So does the temple-tax revival under Joash: "they made a proclamation through Judah and Jerusalem, to bring in for Yahweh the tax that Moses the slave of God laid on Israel in the wilderness" (2Ch 24:9) — a kingdom-wide public notice reviving the Mosaic tax-ordinance under royal warrant.
Fasts Proclaimed and Misused
A proclamation can call a fast as well as a feast. The pagan king of Nineveh is the most thorough example: "he made proclamation and published through Nineveh by the decree of the king and his nobles, saying, Let neither man nor beast, herd nor flock, taste anything; don't let them feed, nor drink water" (Jon 3:7). The publication is broadcast under co-named royal-and-noble authority and the fast covers humans and four classes of livestock — even feeding and drinking are forbidden.
The same instrument can be turned to murder. Jezebel's letters to the elders of Jezreel script a sham fast: "she wrote in the letters, saying, Proclaim a fast, and set Naboth on high among the people" (1Ki 21:9). The publicly-announced city-wide fast and the prominent-seating instruction go out under apparent royal authority by a queen-written, king-sealed letter — and the proclamation's true end is a staged accusation against the seated honouree.
Jehu's proclamation in Samaria operates by the same principle of cover. "Jehu said, Sanctify a solemn assembly for Baal. And they proclaimed it" (2Ki 10:20). The royal consecration-command for a high-grade festival-day to Baal is broadcast by the king's heralds across the land — and the very announcement is what draws every Baal-worshiper into the temple where Jehu's swordsmen wait.
Imperial Edicts to Peoples, Nations, and Languages
The Persian and Babylonian courts in scripture broadcast proclamations through the imperial post-system to every province in their own writing and language. Ahasuerus, after the Vashti affair, "sent letters into all the king's provinces, into every province according to its writing, and to every people after their language, that every man should bear rule in his own house, and should speak according to the language of his people" (Esth 1:22).

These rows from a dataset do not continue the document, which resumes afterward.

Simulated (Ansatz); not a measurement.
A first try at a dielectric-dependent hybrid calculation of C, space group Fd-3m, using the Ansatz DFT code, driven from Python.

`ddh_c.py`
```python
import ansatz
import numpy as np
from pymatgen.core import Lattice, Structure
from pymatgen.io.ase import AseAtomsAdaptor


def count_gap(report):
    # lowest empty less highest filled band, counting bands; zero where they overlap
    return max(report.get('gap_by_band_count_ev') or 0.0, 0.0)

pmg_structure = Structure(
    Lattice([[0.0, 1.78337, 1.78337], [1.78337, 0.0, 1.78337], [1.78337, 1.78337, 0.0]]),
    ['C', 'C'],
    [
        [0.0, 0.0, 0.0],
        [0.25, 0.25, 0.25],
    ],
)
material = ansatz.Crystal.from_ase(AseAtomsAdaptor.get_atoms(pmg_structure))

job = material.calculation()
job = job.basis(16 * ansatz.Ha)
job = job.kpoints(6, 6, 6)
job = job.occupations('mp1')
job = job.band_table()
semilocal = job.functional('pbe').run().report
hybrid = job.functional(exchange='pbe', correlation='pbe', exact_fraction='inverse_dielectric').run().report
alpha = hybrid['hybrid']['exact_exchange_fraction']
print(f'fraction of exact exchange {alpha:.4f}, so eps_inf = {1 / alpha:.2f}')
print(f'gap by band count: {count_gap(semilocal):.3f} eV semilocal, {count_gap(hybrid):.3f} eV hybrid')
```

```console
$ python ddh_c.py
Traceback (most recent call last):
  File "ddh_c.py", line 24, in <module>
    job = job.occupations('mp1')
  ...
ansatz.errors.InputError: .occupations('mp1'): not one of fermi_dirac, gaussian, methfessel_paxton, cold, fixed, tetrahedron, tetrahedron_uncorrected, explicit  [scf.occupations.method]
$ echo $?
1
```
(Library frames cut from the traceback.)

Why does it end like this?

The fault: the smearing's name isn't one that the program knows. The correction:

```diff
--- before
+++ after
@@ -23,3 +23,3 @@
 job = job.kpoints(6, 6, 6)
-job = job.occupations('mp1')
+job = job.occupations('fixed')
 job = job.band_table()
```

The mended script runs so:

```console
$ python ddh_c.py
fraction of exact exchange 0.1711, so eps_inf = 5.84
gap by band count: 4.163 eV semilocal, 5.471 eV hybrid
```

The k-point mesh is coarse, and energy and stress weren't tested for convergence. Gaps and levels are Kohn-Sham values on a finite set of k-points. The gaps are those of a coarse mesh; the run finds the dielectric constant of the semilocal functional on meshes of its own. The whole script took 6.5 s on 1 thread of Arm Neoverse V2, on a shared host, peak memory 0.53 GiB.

The reversal-decree under Mordecai uses the same machinery at full extension: "he wrote in the name of King Ahasuerus, and sealed it with the king's ring, and sent letters by posts on horseback, riding on swift steeds that were used in the king's service, bred of the stud" (Esth 8:10), so that "the decree should be given out in every province, was published to all the peoples, and that the Jews should be ready against that day to avenge themselves on their enemies" (Esth 8:13). The royal ring, the post-system, the every-province publication, and the all-peoples broadcast are the standard imperial-proclamation furniture.
A smaller-scale court proclamation honors the man the king delights to honor. The crown-and-horse parade is to go out with a herald: "cause him to ride on horseback through the street of the city, and proclaim before him, Thus it will be done to the man whom the king delights to honor" (Esth 6:9).
Babylon's proclamations are addressed in the same idiom — to the whole earth in all its languages. "Then the herald cried aloud, To you⁺ it is commanded, O peoples, nations, and languages, that at what time you⁺ hear the sound of the cornet, flute, harp, lyre, psaltery, dulcimer, and all kinds of music, you⁺ fall down and worship the golden image that Nebuchadnezzar the king has set up" (Dan 3:4-5), with the noncompliance penalty published in the same cry: "whoever does not fall down and worship will the same hour be cast into the midst of a burning fiery furnace" (Dan 3:6).
The same king's later open-letter announcement uses the same audience-formula in epistolary form: "Nebuchadnezzar the king, to all the peoples, nations, and languages, that dwell in all the earth: Peace be multiplied to you⁺" (Dan 4:1).
Belshazzar's court-honor for Daniel runs the same wiring. "Belshazzar commanded, and they clothed Daniel with purple, and put a chain of gold about his neck, and made proclamation concerning him, that he should be the third ruler in the kingdom" (Dan 5:29).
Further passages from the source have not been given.